Application of Multiprocessing

Table of Contents

In this tutorial, we demonstrate how multiprocessing can be used to run custom experimental simulations that are difficult to implement using the ExperimentManager API alone.

Problem Description

We consider two crop rotation systems:

  • Maize → Wheat → Soybean

  • Maize → Wheat

Our objective is to evaluate specific planting date combinations, where wheat is planted before soybean. For example, wheat may be terminated on 26th April, followed by soybean planting on 1st May.

Simulation Design

The experiment evaluates multiple planting-date scenarios:

  • Soybean planting dates are spaced every 5 days

  • A total of 11 soybean planting dates are considered

  • For each soybean planting date, the corresponding wheat termination date is adjusted accordingly

  • Each planting-date combination is simulated for both rotation systems

This results in a total of:

\[2 \times 11 = 22\]

independent simulation runs.

Why Multiprocessing?

Although these simulations could be executed sequentially using a simple loop, they are independent tasks and therefore well suited to a multiprocessing approach. Using multiprocessing:

  • Reduces overall execution time

  • Demonstrates how custom simulation workflows can be scaled

  • Provides flexibility beyond what is easily achievable with the ExperimentManager API

In this tutorial, multiprocessing is used primarily for demonstration purposes, showing how multiple simulation jobs can be dispatched and executed concurrently.
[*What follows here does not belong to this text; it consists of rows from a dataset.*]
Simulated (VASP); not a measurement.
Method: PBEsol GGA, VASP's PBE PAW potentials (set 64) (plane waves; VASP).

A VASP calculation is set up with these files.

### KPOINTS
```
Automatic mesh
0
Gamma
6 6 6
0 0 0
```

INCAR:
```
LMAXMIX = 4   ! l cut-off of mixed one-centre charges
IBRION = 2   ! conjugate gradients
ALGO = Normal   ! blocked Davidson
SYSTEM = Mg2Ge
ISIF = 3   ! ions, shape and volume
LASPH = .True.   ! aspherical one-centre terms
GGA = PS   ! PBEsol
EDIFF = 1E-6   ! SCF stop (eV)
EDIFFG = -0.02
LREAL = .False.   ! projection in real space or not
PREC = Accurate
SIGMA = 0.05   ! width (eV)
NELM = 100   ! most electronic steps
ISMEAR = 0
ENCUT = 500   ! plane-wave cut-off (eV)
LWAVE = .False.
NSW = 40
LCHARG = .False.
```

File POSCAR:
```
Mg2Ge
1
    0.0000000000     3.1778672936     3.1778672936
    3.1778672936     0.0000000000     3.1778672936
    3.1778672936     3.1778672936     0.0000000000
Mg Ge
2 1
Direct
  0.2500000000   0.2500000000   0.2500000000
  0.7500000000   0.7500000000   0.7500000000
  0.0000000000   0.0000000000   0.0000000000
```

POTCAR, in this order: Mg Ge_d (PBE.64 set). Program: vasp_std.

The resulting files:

Import the necessary libraries

import os
from pathlib import Path
from loguru import logger
from apsimNGpy.core.config import set_apsim_bin_path
from dotenv import load_dotenv

Set up the workspace

Base_DIR = Path(__file__).parent
plots = Base_DIR / 'Plots'
plots.mkdir(exist_ok=True)
out_apsimx = Base_DIR / 'output'
out_apsimx.mkdir(exist_ok=True)

Create arrays for planting and termination dates

soybean_PD = [
 "01-may",
 "06-may",
 "11-may",
 "16-may",
 "21-may",
 "26-may",
 "31-may",
 "05-jun",
 "10-jun",
 "15-jun",
 "29-jun",]

 wheat_termination_date = [
     "26-apr",
     "01-may",
     "06-may",
     "11-may",
     "16-may",
     "21-may",
     "26-may",
     "31-may",
     "05-jun",
     "10-jun",
     "24-jun",
 ]

Zip them up for iteration since are correlated

td_plt = dict(zip(soybean_PD, wheat_termination_date))
def create_jobs(base_file):
  index =0
  for crop in ['Maize, Wheat', 'Maize, Wheat, Soybean']:

      for idx, (soy_planting, rye_termination) in enumerate(td_plt.items()):
          index += 1
          jj = {
              "model": base_file,
              "ID": index,
              "inputs": [
                  {
                      "path": ".Simulations.P3051.Field1.SowSoy",
                      "StartDate": soy_planting,
                  },
                  {
                      "path": ".Simulations.P3051.Field1.HarvestWheat",
                      "Date": rye_termination,
                  },
                  {
                      'path': '.Simulations.P3051.Field1.Simple Rotation',
                      'Crops': crop
                  }
              ],
          }
          yield jj

Tip

The function above returns an iterator that yields jobs one at a time, with each job consumed immediately during execution. This design ensures that jobs are not stored in memory, keeping the memory footprint of simulations low and preventing system overload. These principles are central to apsimNGpy’s architecture, which is explicitly designed to manage large simulation campaigns efficiently on local machines. As a result, even the MultiCoreAPI runs smoothly in the background under high simulation counts; in practice, users can execute on the order of one million simulations on a local device, provided sufficient time is allowed for completion.

base_file = Base_DIR / 'APSIMX' / 'cc_cover.apsimx'

The base file has been configured with a rotation manager. If you require this simple rotation manager, please raise an issue on GitHub and we will be happy to share it.

if __name__ == '__main__':
    # Assumes that the APSIM binary path has been set
    from apsimNGpy.core.mult_cores import MultiCoreManager
    edited_model_path= Base_DIR / 'APSIMX'/'cc_cover_edited.apsimx'
    jobs = create_jobs(edited_model_path)
    manager = MultiCoreManager()
    subset_columns = ['AGB', 'SoyYield']
    manager.run_all_jobs(jobs, ncore=-10, subset_columns=subset_columns)
    df = manager.results
    base_path = Base_DIR / 'Results'
    for tables in df.source_table.unique():
        tb_df = df[df.source_table == tables]
        tb_df.to_csv(base_path/f'{tables}.csv', index=False)
    df.to_csv(Base_DIR / 'Results/simulated.csv', index=False)
    wheat_r= df[df['source_table']=='WheatR']

Tip

In most cases, you do not need to use the MultiCoreManager API. For standard factorial experiments, the built-in Experiment manager is usually sufficient.

However, in more advanced scenarios—such as the example above—where a high degree of customization is required, the Experiment manager may not provide the necessary flexibility. In such cases, MultiCoreManager offers greater control and extensibility.